Astoria graduate departs to rebuild Kabul embassy

Published 4:00 pm Tuesday, April 1, 2003

High-profile engineering jobs are Mauro’s specialtyFollowing the war in Iraq it will be up to civilian engineers and humanitarian workers to rebuild the nation’s infrastructure following the weeks, and possibly months, of fighting that could destroy it.

That kind of work is already going on in Afghanistan where the U.S. military helped bring down the terrorist-supported government of the Taliban. Gary Mauro, 41, who graduated from Astoria High School in 1979, will leave for that nation’s capital, Kabul, Thursday to rebuild the U.S. embassy.

Mauro is an expert in such large engineering and construction projects and will be working for the Halliburton-owned business of Kellogg Brown and Root (KBR). Halliburton is the Houston-based oil services, engineering and construction company, once headed by Vice President Dick Cheney. That firm had been thought to be in the running for a $600 million contract to rebuild Iraq through the U.S. Agency for International Aid, and received some criticism for it because of its close ties to the current administration. Yet on Friday, Halliburton announced that KBR was not a contender for the Iraqi rebuilding contract.

While Mauro said he wouldn’t and couldn’t comment on if his company had any intentions of pursuing work in Iraq, he did say he is extremely proud to be heading off to Afghanistan. He said he’s excited to be part of the effort of bringing a U.S. presence to the nation as a honor to those who died fighting there following the Sept. 11 terrorist attacks.

“To be honest it’s the sense of adventure … and a patriotic component of planting the flag in an important part of the world,” he said when asked about why he’s taking the job.

And to be realistic, he also said overseeing the job will be a big step for his career.

Mauro will be working as the project planner to ensure everything goes smoothly from design to construction. It will be his job to coordinate what needs to be built – and when and to ensure the proper materials are there to get the job done.

To do that in an impoverished nation where most of the materials will have to be shipped in from other parts of the world, all while ensuring tight security, poses some definite challenges, but Mauro said he’s confident that the project should go smoothly.

Varied background

In 1988 Mauro had graduated from Portland State University and was waiting to join the Air Force to serve as a lieutenant. He was approached with a job offer with a Raytheon contractor working on a mobile service tower for Titan IV rockets at Tongue Point and that started his career in engineering in construction. He said the job gave him invaluable experience before being stationed at Vandenburg Air Force Base in Vandenburg, Calif.

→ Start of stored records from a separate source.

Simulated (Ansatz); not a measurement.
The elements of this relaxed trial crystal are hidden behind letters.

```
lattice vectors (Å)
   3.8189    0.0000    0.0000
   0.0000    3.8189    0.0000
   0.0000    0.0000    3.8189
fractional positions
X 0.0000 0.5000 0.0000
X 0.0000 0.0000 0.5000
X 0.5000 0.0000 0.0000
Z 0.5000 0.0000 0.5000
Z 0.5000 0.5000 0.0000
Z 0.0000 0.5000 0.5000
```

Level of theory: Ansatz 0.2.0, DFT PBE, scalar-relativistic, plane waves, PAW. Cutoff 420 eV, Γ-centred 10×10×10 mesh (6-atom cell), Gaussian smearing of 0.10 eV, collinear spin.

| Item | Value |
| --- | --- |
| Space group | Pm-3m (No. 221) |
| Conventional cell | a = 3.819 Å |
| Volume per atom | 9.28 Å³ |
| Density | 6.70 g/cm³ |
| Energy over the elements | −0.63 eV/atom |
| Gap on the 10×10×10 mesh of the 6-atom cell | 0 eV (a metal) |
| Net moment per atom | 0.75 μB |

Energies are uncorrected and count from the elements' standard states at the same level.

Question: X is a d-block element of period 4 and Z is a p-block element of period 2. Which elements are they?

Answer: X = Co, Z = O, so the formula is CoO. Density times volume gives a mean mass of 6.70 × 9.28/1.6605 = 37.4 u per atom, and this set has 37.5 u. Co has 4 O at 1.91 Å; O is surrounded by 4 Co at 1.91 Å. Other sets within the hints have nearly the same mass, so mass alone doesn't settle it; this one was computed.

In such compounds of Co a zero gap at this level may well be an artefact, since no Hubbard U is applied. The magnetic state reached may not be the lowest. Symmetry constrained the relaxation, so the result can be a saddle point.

Following his stint in the military, Mauro worked from 1991 to 1994 at the U.S. Department of Energy’s Savannah River Site near Aiken S.C. He said this is the Southeast’s equivalent of the Hanford facility in Eastern Washington. Mauro then went to work for the firm Jacobs Engineering to help plan the Yucca Mountain project. That project is a plan to store America’s spent nuclear fuel in a mountain in Nevada and Mauro said he worked on it for two years until 1996. That lead to several other engineering projects including working as a management consultant for the Korea Power Engineering Company in Seoul, South Korea, before he was offered the opportunity to join the project of rebuilding and strengthening U.S. embassies around the world in October 2002.

He had been working on U.S. Consulate in Sao Paulo, Brazil, when he was offered the job of rebuilding the Kabul embassy.

“These were high-profile projects, important to the country and I couldn’t resist,” he said.

Working in Kabul will mean leaving his wife of five years, Paula, in Astoria, but Mauro said after a life’s career of foreign and national jobs that goes with the territory. And even after a life spent working in such a diverse field, he said he still enjoys coming back.

“There’s no town like home town,” he said.